Showing posts with label dual timelines. Show all posts
Showing posts with label dual timelines. Show all posts

Thursday, June 6, 2024

Shelterwood: a story of survival, justice served and righting wrongs

Shelterwood by Lisa Wingate is a dual timeline story set in Oklahoma. 1909, eleven-year-old Olive August Radley knows that her stepfather has ill intentions toward the two Choctaw girls who live with her family. When the older girl disappears, Ollie takes the younger girl and flees into the woods. Together they set out on a perilous journey to the rugged Winding Stair Mountains, trying to avoid the outlaws, treasure hunters and desperate men along the way. Eighty-one years later, Valerie Boren O’dell is a law enforcement ranger who arrives at the Horsethief Trail National Park, seeking a quiet place as she tries to balance her career and single parenthood. She quickly learns about a local controversy over the park’s opening, a teenage hiker goes missing and a long hidden burial site of three children was discovered deep in a cave. Val soon learns the tragic and deadly history of the area as she tries to uncover the truth. 

Lisa Wingate has made a name for herself as a writer of emotional and often forgotten stories in history. Shelterwood traces the story of children abandoned by the law, the conflicts over the land and its riches and the long battle to see wrongs righted and justice done. I love Lisa Wingate books and Shelterwood sounded compelling and interesting; however, it was a chore to read. It wasn’t hard to read because of the subject matter which was indeed a heavy topic but important to discuss. There was a bit of confusion of who the characters were and their relationship to the two main characters: Ollie and Val. The back and forth between timelines, which usually doesn’t bother me, took me out of the story and it was hard to readjust for the new chapter. Overall, I didn’t enjoy it as much as I have other Lisa Wingate books. However, if the book interests you, I recommend giving it a try. 


Shelterwood is available in hardcover, paperback, eBook and audiobook


Tuesday, April 7, 2020

The Book of Lost Friends: rediscovering lost family histories


The Book of Lost Friends by Lisa Wingate is a story of recovering history when time and people have long buried it. The story opens with a young girl, as she prepares to make an important speech, and her teacher who encourages her to be a voice for those lost. Rewind to Louisiana, 1875 as Hannie Gossett, 18, wakes from a vivid and recurring dream of when her family was torn apart. She lives on an old plantation which used to see grander days. She soon finds herself on a journey that takes her far from her home and on a path to a new beginning. The next chapter opens with Benedetta “Benny” Silva in Augustine, Louisiana, 1987. She is having a horrible beginning to her first day as a teacher. She tries to teach her students; but they aren’t interested in the symbolism of George Orwell’s Animal Farm. Switching between Hannie in 1875 and Benny in 1987, the two timelines emerge as Hannie searches for a missing person, she begins to collect the names of lost family members for people she meets on her journey, in hopes to reunite families as well as finding her own. Benny struggles to find a way to reach her students when a chance discovering of an old family Bible and leather ledger sends Benny and her students on a history lesson that threatens to shake the status quo.

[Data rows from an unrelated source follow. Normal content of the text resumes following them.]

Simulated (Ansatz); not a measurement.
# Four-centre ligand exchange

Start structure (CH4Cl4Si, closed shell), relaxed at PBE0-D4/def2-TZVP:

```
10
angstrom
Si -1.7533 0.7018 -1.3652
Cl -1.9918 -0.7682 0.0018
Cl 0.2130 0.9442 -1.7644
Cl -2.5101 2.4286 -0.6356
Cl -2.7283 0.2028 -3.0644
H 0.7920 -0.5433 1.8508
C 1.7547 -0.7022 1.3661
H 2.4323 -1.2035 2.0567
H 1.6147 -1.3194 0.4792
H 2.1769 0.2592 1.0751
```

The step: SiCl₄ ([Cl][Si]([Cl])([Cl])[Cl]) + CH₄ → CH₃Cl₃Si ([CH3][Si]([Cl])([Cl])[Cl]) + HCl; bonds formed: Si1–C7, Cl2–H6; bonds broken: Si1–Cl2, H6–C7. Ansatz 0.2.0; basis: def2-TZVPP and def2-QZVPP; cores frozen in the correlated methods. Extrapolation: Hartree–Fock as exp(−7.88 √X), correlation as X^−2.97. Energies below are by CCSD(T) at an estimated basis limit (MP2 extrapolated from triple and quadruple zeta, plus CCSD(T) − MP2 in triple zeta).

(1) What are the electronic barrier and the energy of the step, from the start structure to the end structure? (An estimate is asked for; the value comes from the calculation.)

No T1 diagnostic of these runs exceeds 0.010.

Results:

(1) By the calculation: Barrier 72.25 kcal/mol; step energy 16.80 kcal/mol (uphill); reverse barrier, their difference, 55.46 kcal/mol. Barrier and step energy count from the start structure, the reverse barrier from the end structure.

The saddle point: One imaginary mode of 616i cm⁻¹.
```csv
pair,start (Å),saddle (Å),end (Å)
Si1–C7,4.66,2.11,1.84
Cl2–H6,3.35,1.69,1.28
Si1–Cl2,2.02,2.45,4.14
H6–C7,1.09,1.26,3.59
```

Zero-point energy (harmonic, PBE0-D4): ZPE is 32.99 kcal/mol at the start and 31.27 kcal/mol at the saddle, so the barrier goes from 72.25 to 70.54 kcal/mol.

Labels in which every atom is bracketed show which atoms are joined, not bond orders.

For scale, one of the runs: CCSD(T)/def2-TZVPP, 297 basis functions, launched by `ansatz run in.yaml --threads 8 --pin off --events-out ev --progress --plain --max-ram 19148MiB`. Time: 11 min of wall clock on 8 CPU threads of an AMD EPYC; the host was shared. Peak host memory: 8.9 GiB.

The Book of Lost Friends is inspired by the real letters from the “Lost Friends” column of the Southwestern Christian Advocate which published letters from freed slaves looking for their families. It was a piece of history that I wasn’t not aware of and was interested to read as Ms. Wingate uses the actual letters from the column. The book is essentially about remembering those who came before us as the main theme can be found in this quote: “We die once when the last breath leaves our bodies. We die a second time when the last person speaks our name.” This theme reminded me of the second death seen in Disney’s Coco (2017). The book is very slow moving as it switches between timelines. It isn’t clear how the two are connected until about three-quarters into the story. It truly didn’t become interesting until the connection is made between the timelines and the action speeds up. It was hard to connect with the characters. I found Hannie to be the most interesting and a bit surprising as she finds herself in situations that she must learn to adapt on the fly. I found Benny to be a bit naïve and dim. She was the stereotypical first year teacher who was going to have an impact on her students. She seems at a loss when her first attempts fail miserably. Some of the conflict which I thought would boil over and cause a big “battle” fizzled and the “villains” of the story essentially would just be feared from afar. Overall, I enjoyed the book as a piece of history is used to tell the lost family history of many black families. And if readers are willing to stick with it, I think they will find that they will enjoy it too. I recommend The Book of Lost Friends.